@springyzone wrote:

@whiznumber6 wrote:


Different strokes for different folks, I guess...

 

While I certainly might be prepared to pay $250 for an item (and have that as my maximum bid on an item), I don't particularly want to pay that - I'll happily take the option of getting it for $25 if I can. 

 

The chap who puts in a bid early may have $100 as his maximum, but be prepared to go much higher if a bidding war ensues. Placing the $250 bid at the very end catches him unaware, and means I get the item at the next bid over $100 rather than perhaps double that. 


I used to be like crow & just put in my top bid early, because I don't trust my computer to be up to the exact second with bidding etc.

But I got annoyed one time when a bidder outbid me with small increments-maybe about 15 or more of them?  And took the lead. I shrugged my shoulders and thought no worries, they can have it. 

Went to check the next day (about 24 hours later) & they were still in the lead so thought no more of it. I was shocked a few days later to find I was the winner. That other person had withdrawn their last bid. 

To this day, I believe it was shill bidding or else someone who just wanted to expose my top bid & I can't tell you how annoying I found it. But for that person who withdrew their bid, I would have got it for half the price as there were no other bidders. Half the price wasn't dirt cheap either. My top bid was in the high range which would be okay if a few bidders had been there but felt like scamming if it was shill bidding.

I can't explain it better & I know I had put that in as a top auto bid but it felt like it had been pushed there by unfair means, which I resented.

 

So after that day, I swore never again put myself in that position so now in an auction format, I tend to bid in the last few hours.

 


I got religion when I was bidding on items from a particular seller, and consistently beating another bidder. The seller put a large number of items up, I put in the same monster bid on all of them within a few minutes of them being listed, and the disgruntled under-bidder (who had by then worked out what my maximum was by nibbling away in $5 increments on one of the items) put in a bid five dollars less than my maximum on every single item about ten seconds before the end of each auction.
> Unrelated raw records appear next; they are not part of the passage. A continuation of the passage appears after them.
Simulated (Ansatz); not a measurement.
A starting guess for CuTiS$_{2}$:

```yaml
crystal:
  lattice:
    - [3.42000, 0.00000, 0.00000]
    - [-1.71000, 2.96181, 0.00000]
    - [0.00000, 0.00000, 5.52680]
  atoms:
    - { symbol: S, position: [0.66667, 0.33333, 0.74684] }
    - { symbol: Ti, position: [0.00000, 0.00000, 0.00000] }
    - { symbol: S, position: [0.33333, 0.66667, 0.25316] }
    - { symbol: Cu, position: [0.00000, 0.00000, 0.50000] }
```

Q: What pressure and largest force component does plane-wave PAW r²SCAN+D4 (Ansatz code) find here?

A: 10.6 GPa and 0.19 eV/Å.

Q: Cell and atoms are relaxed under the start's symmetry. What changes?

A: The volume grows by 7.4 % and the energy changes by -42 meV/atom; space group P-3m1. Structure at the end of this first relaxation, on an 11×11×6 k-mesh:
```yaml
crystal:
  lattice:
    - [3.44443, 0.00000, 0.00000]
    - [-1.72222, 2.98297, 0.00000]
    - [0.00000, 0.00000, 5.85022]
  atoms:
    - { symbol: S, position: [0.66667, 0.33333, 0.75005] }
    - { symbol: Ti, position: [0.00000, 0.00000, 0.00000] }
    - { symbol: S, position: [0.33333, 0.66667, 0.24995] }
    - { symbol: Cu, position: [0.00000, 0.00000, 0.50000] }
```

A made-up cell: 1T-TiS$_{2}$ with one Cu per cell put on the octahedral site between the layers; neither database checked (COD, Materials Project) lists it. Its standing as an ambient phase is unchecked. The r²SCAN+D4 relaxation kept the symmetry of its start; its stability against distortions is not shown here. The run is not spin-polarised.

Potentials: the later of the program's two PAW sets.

I wound up being a couple of thousand dollars in the hole as a result.

 

(Mind you, I got my own back on the next batch the seller put up - I put in a modest opening bid on each one, just to signal that I was bidding. The other guy assumed I was putting in the same maximum amount as before, and put in his last minute "I don't want the item myself, I just want to make him pay through the nose" bids. From the previous batch, I'd seen how high he was setting his maximum bids, and had programmed a sniper service to put in a bid five dollars or so lower than his maximum a few seconds before each item ended. This time around, HE got all the items - which he may not even have wanted - and at a hugely inflated price. Turnabout is fair play...).

Now I use a sniper service, timed to place the bid seven seconds before the end of the auction. In the almost ten years I've been using it (and probably at least a couple of thousand items), I can only recall missing out on item because the service was down at the time the auction ended.